Highly agree with the first point, companies should not be able to hold exclusive rights to any product they no longer provide support for.
Abandonware and unsold products are one of the few cases in which I consider piracy ethical
It gets worse than this.
Not only does most scientific instrument software become abandonware, but there are companies that sell instruments that use the exact same components as they did 20 years ago. The only difference is now they swapped the stainless steel parts for plastic and charge luxury car prices for what will be a piece of garbage in 3 years. These pieces have nothing to do with chemical compatibility and everything to do with increasing the frequency of maintenance that the older models never needed.
IP shouldn’t exist in general.
It was so hard for me to grasp at some point over a decade earlier that in the past, in the middle ages and earlier for example, that people would publish all these educational books…and none of the info was copyrighted; literally anyone could find some book published by some random Greek or Arab person and just take all the knowledge, and release their own stuff that just freely builds on the knowledge contained within, or that inventions could be copied by anyone and no one was like ‘pay me for my brilliance’.
Absolutely. Free flow of information without pay wall allows humanity to collectively build upon itself.
Yes, but it’s important to remember that a much (most?) of that work was performed by those with hereditary wealth, under the patronage of those with hereditary wealth, under the patronage of the church, or by clergy who had plenty of free time beyond their duties and no separate need to earn income for housing and food. In fact, one reason to enter the clergy was to gain access to the resources to pursue other activities.
Kinda related, in the company I used to work everything was done in SAS, an statistical analysis software (SAS duh) that fucking sucks. It’s used to be great, but once your on their environment you are trapped for fucking forever. I hated it and refuse to learned it over what was basic for my daily tasks. A couple of months I moved to another company that used to pay a consulting firm for my job, so my boss and me had to start everything fresh and the first thing we did was to study what are going to use as statistics software and I fight tooth and nails for Python and one of the points I pushed was that if in the future we decide to move out of Python we could easily can do it, while other solutions could locked up us with them.

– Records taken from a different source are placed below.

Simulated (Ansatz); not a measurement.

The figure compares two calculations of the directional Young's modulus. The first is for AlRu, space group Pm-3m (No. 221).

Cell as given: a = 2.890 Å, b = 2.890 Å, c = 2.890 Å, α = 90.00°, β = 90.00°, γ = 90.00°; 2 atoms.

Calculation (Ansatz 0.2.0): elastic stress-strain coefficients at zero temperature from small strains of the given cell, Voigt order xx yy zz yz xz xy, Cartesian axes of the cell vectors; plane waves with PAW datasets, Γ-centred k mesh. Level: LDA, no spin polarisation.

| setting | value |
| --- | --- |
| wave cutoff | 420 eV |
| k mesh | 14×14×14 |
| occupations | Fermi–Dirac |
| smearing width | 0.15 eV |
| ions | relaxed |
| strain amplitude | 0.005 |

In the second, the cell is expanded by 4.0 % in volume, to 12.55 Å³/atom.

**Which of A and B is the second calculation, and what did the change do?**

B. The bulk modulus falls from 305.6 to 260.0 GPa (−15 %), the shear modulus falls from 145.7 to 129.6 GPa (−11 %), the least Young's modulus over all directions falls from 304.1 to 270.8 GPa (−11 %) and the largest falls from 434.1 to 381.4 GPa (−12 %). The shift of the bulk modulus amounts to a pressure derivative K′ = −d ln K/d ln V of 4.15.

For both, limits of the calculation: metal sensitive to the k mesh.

God, back when I was a kid my father used to be against me playing video games so I’d have to find some free way to game and I just lived on abandonware games. I downloaded games that were either kind of old and came out around the mid-90’s or even earlier, or had just been abandoned; that and a ton of gaming on emulators.
So many fun old games, sooooo many fun old games. Also lots and lots of ASCII rpg games, lots and lots of ASCII rpg games.